When Donald Trump becomes president at noon Friday, it will be the end of an era — the Reagan era.
Since 1980, the Republican Party has been explicitly conservative. It tried, sometimes harder than at other times, to govern conservatively. Republican candidates generally campaigned as conservatives. When GOP lawmakers did unconservative things, they tried to give their actions a conservative gloss, or to excuse them as a rare deviation from conservatism.
Conservatives had fought since the 1940s (they backed Robert Taft over Dwight Eisenhower in the 1952 primary) to take over the GOP. The nomination of Barry Goldwater was a breakthrough, the election of Reagan a triumph. The 1994 election, installing Newt Gingrich as speaker of the House, was the next step.

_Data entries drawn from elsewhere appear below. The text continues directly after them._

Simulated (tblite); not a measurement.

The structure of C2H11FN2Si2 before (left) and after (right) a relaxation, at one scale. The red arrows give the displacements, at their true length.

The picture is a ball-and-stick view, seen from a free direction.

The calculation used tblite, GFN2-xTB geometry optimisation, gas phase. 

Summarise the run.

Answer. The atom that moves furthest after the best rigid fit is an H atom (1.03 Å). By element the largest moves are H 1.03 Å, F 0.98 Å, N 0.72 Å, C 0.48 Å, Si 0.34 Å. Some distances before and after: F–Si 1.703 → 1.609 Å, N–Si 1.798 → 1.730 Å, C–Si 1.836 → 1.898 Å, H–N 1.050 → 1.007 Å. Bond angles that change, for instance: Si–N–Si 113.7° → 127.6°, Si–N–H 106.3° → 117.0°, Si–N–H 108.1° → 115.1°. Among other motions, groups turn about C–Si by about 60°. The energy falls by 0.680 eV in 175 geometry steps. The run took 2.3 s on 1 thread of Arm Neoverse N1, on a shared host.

Then the Bush era and Tea Party seemed to finish the job. Liberal Republicans such as Arlen Specter and Lincoln Chafee became creatures of the past, nearly extinct. Conservatives took all the leadership posts, and the internal squabbles weren’t conservatives-vs-liberals as they were in the 50s through the 90s, because the conservatives had won. Conservatives had taken over the party.
Then 2016 happened.
The past 60 years of the conservative movement looked as though it would reach a climax, with a stacked presidential field of conservatives. Tax-cutting governors, crusading conservative lawmakers, pro-lifers and free-traders all, competed to see who had the best plan to reform entitlements and roll back regulations.
But these ideological offspring of Goldwater and Reagan all lost, big league, to Trump.
The professional conservative movement over the past 40 years has essentially been Reaganite. Smaller and limited government has been the unifying factor, and social conservatism was dominant and crucial. Trump ran on neither of these things. In several ways, he ran against them.
There’s plenty of evidence Trump’s heterodoxy helped him win. A Gallup poll recently asked 1,000 adults what issues they most want addressed immediately. “Keeping U.S. jobs from going overseas,” was top by a substantial margin. “Reducing the influence of lobbyists and big money in politics,” was the runner-up. Funding infrastructure was in third place. The next two priorities were fighting the Islamic State and imposing tariffs.
Trump may not be popular nationally, but his agenda, with its protectionism, big spending and anti-big business talk, certainly is.
So how should conservatives, including the leadership in both chambers of Congress, proceed for the next four years?
Simply going along with Trump’s unconservatism would be a mistake. His tariffs would hurt the people he thinks they would help. His big spending will not only distort the economy and create pressure for tax hikes, but will also legitimize Democrats’ overspending. And the GOP must not go along with any Trump plan that deals away the lives of the unborn.
But having said this, it must also be said that Republicans cannot set forth into the future as though nothing has happened, as some of them seem intent on doing. Trump isn’t Reagan in character — that is obvious — and he isn’t Reaganite in policy either.
Conservatism will sometimes need to resist Trump and often need to persuade him. But it must also learn from Trump.
What Trump saw that so many conservatives missed was that people want a president who fights for them against the bad guys. However misguided Trump’s protectionism is, it was taken as a promise to defend the working guy against the Chinese. Trump’s “drain the swamp” talk has persuaded men in hard-hats that he is on their side against Beltway insiders in tasseled loafers. His immigration and crime rhetoric taps into darker fears about who the bad guys are.
As Nobel-prize winning behavioral economist Daniel Kahneman explains, people are not persuaded by facts and numbers, statistics and arguments. They are persuaded by people they like. Trump won a big majority of the states because voters in them liked the way he spoke for them.
Conservatism needs to learn from this. Rolling out spreadsheets about Social Security’s path to insolvency may win plaudits in conservative think tanks, but it’s not going to win elections. Conservatives don’t have to give up their principles, but they do have to put a human face on their math, and make ordinary people realize that free market conservatism works for the little guy by giving everyone opportunity.
There is plenty of Trump-style talk that serves conservative ends. Draining the swamp is crucial to conservatism because Beltway bandits are the biggest obstacle to spending cuts. Trump has successfully cast regulatory reform as a way to bring back jobs. Across the board, conservatives need to explain how their policies defend the regular guy against some special interests, as Trump did.
Conservatives can’t merely change their rhetoric, though. Some priorities and even policies need to change. Cutting the top income-tax rate, preserving loopholes for hedge funds, and fighting for Wall Street’s wish list are all worthless, or worse. There’s a new political reality. Conservatives need to adapt to it.